Walk into any plant floor in 2026 and you’ll see something that should be shocking - but somehow isn’t. The PLC running the line was likely designed in the early 2000s. The protocol it’s speaking was probably standardised in 1979. The HMI looks like Windows 95 had a baby with a calculator. And somewhere in the back office, a tired controls engineer is gluing it all together with VBA and ladder logic - and, probably, hopes and prayers.
And this isn’t a story about technical debt. Technical debt implies a deliberate trade-off - you took a shortcut, you know about it, and you’re planning to fix it. What we have in industrial automation is something stranger and harder to talk about: a kind of institutional fear. We are not stuck on legacy protocols because they are the best tool for the job. We’re stuck on legacy protocols because nobody wants to be the person who broke the line.
And the worst part about all of this is that the caution I’m talking about has fundamentally metastasised into something much worse - it’s become an excuse. And the people paying the price are not the vendors, not the integrators, and not even the engineers - it’s the end users. Operators, technicians, plant managers, and ultimately the customers downstream who deal with the consequences of systems that should have been retired a decade ago.
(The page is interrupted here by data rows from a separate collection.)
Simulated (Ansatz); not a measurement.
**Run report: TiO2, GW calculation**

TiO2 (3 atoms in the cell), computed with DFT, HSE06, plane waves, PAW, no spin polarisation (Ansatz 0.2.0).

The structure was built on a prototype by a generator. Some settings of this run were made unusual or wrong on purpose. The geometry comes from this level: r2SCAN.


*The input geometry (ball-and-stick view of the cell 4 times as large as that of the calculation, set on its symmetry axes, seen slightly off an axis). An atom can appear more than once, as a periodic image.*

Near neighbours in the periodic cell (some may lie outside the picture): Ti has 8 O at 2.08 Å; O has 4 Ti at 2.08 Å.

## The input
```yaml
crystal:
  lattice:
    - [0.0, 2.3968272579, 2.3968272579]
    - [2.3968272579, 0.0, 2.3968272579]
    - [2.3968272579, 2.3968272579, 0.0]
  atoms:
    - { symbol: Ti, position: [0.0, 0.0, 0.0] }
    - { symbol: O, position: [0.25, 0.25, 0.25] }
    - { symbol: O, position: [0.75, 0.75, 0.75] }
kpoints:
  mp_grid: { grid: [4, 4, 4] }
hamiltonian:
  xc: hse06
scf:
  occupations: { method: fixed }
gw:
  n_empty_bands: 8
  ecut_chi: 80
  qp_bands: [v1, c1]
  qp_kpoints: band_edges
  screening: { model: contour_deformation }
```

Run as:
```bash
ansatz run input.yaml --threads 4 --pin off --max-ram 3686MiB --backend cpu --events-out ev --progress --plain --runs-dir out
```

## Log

The industrial space needs to be braver. Not reckless, not credulous, not chasing every new acronym that comes out of a vendor pitch deck - but braver than the version of itself that has been hiding behind earned caution as a justification for not doing the harder work. I think FlowFuse represents a much braver way forward, honestly - and I think I have a pretty strong argument for that case in this article.
The frontier technologies are here. The new protocols are here. The new providers are here. The end users have been waiting.
It’s time we stopped making them wait.